The tweet erupted a quote-tweet-led thread of successful entertainers, writers, and creatives documenting their big break at their post-30 age. With over 650 quote tweets and 12,000 retweets in the chain, Twitter users felt empowered to add their own story to the mix.
“You’re allowed to feel discouraged, it’s all part of it, but feel it, and move forward with even more ferocity. Fall down, get up and move forward with more power,” Hannah Beachler concluded in her tweet. The Academy Award-winning production designer was 43 when she landed her first breakout production design job on the set of Fruitvale Station. She also noted that she was 50 when she won an Oscar for Black Panther.

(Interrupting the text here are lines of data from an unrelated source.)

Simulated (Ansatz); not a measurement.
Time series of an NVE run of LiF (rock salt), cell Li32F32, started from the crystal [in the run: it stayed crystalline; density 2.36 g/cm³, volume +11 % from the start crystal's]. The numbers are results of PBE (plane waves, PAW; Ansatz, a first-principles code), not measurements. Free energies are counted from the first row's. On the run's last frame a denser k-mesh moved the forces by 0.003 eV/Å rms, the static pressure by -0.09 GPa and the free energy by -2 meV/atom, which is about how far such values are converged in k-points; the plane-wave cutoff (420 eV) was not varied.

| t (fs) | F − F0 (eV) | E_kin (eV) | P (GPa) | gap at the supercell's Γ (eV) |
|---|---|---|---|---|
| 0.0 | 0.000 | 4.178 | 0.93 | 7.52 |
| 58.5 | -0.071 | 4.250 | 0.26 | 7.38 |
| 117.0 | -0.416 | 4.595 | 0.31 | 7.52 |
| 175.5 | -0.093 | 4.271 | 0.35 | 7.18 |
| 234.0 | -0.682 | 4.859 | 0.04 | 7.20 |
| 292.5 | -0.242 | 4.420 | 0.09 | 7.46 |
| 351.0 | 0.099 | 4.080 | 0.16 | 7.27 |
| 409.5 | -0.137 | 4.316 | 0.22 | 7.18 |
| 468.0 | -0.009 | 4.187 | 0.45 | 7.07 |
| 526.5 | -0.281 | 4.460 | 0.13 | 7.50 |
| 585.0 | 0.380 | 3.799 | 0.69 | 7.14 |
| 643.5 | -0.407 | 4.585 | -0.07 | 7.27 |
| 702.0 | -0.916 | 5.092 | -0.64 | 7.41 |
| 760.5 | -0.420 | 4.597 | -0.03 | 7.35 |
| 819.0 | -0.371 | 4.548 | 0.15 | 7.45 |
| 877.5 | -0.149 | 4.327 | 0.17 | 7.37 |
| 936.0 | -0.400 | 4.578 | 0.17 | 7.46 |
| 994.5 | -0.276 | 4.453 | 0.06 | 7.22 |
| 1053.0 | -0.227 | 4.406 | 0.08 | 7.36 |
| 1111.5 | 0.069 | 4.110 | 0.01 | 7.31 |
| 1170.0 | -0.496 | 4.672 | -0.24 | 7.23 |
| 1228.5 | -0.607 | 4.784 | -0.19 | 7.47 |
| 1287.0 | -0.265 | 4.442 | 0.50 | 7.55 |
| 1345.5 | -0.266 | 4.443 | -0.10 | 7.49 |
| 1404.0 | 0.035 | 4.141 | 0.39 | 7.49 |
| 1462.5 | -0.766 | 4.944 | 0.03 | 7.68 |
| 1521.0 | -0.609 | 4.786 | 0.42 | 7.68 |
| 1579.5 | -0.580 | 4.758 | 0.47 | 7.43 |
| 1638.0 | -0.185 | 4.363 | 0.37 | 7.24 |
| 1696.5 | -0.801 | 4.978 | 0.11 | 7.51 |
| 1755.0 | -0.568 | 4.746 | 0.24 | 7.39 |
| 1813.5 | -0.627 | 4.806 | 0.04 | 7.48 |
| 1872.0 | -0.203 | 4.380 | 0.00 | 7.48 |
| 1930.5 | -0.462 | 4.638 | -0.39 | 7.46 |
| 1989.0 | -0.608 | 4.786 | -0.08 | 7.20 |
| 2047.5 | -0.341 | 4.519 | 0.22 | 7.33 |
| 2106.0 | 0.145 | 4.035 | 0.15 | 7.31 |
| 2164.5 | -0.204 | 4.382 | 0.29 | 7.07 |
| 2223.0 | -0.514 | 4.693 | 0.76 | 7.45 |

With a rise in social media usage comes access to the lives of successful people of all generations, sometimes creating an illusion that we should be as successful and financially stable as the 15-year-old TikTok star parading our newsfeed. Lists like Forbes‘ “30 Under 30” and cover stories that focus on twentysomething success push the idea that accomplishments should happen during youth and not the realistic, logical perspective that success welcomes different ages. As New Yorker staff writer Rachel Syme added to the thread, “Thinking you have to have accomplished xyz by a certain age: a mentality we are leaving behind after 2020, friends. There is no more time to feel you have no more time.”